Ephemeral feedback for actions like Fix applied, Citations checked, and
Copied. Same canonical tokens, four incompatible form factors:
where the toast lives, how it animates in/out, and whether it occupies dedicated space
or shares the layout. All four ship a role="status"/aria-live="polite"
region — fixing the unannounced-results SR gap the audit flagged.
A single dedicated slot pinned to the bottom of the taskpane. The toast replaces the last result row's space for a few seconds, then leaves. Reads as a physical card lifted off the paper — engraved-parchment aesthetic preserved with a soft hairline + 1px shadow. Single-slot means newest message wins; no stacking complexity.

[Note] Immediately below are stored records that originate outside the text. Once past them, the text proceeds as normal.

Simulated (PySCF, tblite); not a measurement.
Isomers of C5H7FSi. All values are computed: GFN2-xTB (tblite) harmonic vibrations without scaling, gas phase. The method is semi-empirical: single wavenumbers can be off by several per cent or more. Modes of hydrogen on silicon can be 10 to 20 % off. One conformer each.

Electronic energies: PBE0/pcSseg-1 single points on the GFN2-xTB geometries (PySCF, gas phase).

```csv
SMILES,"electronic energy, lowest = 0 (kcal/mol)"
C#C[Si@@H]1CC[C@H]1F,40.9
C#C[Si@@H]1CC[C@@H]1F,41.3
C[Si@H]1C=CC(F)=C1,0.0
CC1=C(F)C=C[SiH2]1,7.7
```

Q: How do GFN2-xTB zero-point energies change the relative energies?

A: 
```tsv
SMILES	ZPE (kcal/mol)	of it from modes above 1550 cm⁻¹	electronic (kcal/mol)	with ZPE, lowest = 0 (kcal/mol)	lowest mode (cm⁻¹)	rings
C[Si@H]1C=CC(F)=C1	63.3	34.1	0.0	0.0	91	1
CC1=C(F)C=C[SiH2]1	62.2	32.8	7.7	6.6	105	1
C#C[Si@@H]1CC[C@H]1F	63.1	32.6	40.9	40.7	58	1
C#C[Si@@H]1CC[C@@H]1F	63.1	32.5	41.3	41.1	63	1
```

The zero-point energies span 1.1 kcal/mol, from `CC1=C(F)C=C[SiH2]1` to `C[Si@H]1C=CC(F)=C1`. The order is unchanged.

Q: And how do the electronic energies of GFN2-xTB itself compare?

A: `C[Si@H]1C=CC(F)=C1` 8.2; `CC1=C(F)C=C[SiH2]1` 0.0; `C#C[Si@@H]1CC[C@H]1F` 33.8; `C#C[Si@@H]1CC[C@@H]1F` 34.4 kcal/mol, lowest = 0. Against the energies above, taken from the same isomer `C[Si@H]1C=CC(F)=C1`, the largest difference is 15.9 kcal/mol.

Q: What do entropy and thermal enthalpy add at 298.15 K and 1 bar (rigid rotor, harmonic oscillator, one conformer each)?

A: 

A full-width strip docked to the top of the pane, pushing content down rather than floating over it. Drops down, pauses, lifts back up. The ribbon uses a 3-px top edge in the semantic color and a tint wash — no fill-on-fill clash. Most assertive of the four; suits a product where confirmations should be felt not just seen.
A first-class citizen of the layout: a dedicated status row that sits between the header and the result list, lives in flow, and animates with a horizontal slide + opacity (not vertical). Quiet, persistent-while-relevant, no float, no overlay. Most native to the engraved-parchment metaphor — it behaves like a printed marginal note.
A small column pinned to the top of the pane. Each new toast pushes the others down — you keep the full history of what just happened (fix applied, then copied, then error). Slides in from the right; old items fade & collapse. Best for the SwiftUI launcher, which has no 350 px constraint and benefits from a visible audit trail of recent actions.
A · dock: 1 toast, bottom-anchored, fades after 3s. Most Material-y, but executed in parchment.
B · push: 1 toast, top-anchored, pushes content (re-flows). Most assertive, most "noticed".
C · replace: 1 toast, in-flow, lives above results. Most native to engraved-parchment, lowest visual cost.
D · stack: Multi-toast, top-anchored, history-preserving. Best for launcher / wide panes; most complex.
All four use the same canonical tokens (raised, hair, tints, ink-soft, mono labels, --green/--err/--gold-text).
The aesthetic cost difference is zero — the form-factor difference is the whole point.
Every direction exposes role="status" + aria-live="polite", fixing the WCAG unannounced-results gap.